On the ambiguity of taking intuition as one’s grasp of unmediated knowing, or of content just appearing, presenting itself to our consciousness already wrapped up as a belief.
Is it something we do, or it just happens to us?
Something must be happening. Irrespectively of external stimuli, such credence is born about the same time we realise we got it. An intuitive, non-inferential belief, an analytical philosopher would call it, rather stubbornly resistant to further inferential reflection — not the philosopher; one hard to explain or justify.
What is it then? An immediate, direct, and non-discursive apprehension of some idea about something. Unquestionable, simple, self-evident.
Seymour Papert[1] famously said you can’t think about thinking unless you think about thinking about something. So as far as intuition goes, such something just pops. Without even thinking about it, you end up thinking it’s true.
Einstein[2] said a new idea comes suddenly in a rather intuitive way, not by conscious logical conclusions, and that you’ll end up finding a logical way to justify it by thinking it through afterwards.
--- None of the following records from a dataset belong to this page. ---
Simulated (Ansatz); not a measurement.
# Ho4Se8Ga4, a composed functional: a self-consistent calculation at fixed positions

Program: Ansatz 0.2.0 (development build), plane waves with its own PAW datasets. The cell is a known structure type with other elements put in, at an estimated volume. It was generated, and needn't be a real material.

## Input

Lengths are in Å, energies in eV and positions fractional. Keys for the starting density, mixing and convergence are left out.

Of course, you have to know what you were thinking about, to begin with. There’s a required degree of accumulated experience for it to possibly coalesce and, above all, make sense.
So, you have to have it already, somewhere within you, so you can birth it, like a bubble in a lava lamp.
But such ambiguity looks like a scrambled egg, where yolk and white are rather hard to tell apart. I find it reminiscent of James-Lange theory on emotions: we meet an idea and tremble, and because we tremble we believe in it.
Maybe an analogous experiment to the one Carney Landis[3] did in the roaring twenties could be tried. His subjects swallowed a small balloon attached to a rubber tube, along with a similar device inserted into their rectums. Upon an electric shock as strong as they could bear, an array of measures were taken to isolate the physiological changes causing the ensuing emotions; incidentally, surprise was the only subjective state consistently caught.
Well, surprising is indeed what would qualify as a defining characteristic of intuition.
Now, if you happen to be a Jedi[4] you’re in a much better position to reach the truth solely from your own intuition — they call it the force there. You’ll just have to go beyond mechanistic facts and shades of meaning and you’ll be able to turn off the targeting computer on the Death Star run.
Bang!
[1] Papert, S. (2005). You can’t think about thinking without thinking about thinking about something. Contemporary Issues in Technology and Teacher Education, 5(3/4), 366–367.
[2] Stachel, J. (1994). Scientific Discoveries as Historical Artifacts in Gavroglu, k., Christianidis J., Nicolaidis E. Trends in the Historiography of Science. Dordrecht: Springer Netherlands.
[3] Landis, C. (1926). Studies of emotional reactions. V. Severe emotional upset. Journal of Comparative Psychology, 6(3), 221–242 cited in Hunt, M. M. (2007). The story of psychology. New York: Anchor Books.
[4] Fader, S. (2005). “A Certain Point of View”: Lying Jedi, Honest Sith, and the Viewers Who Love Them in Decker, K. S., Eberl, J. T. (Eds.) Star Wars and Philosophy — More Powerful Than You Can Possibly Imagine. Chicago: Open Court.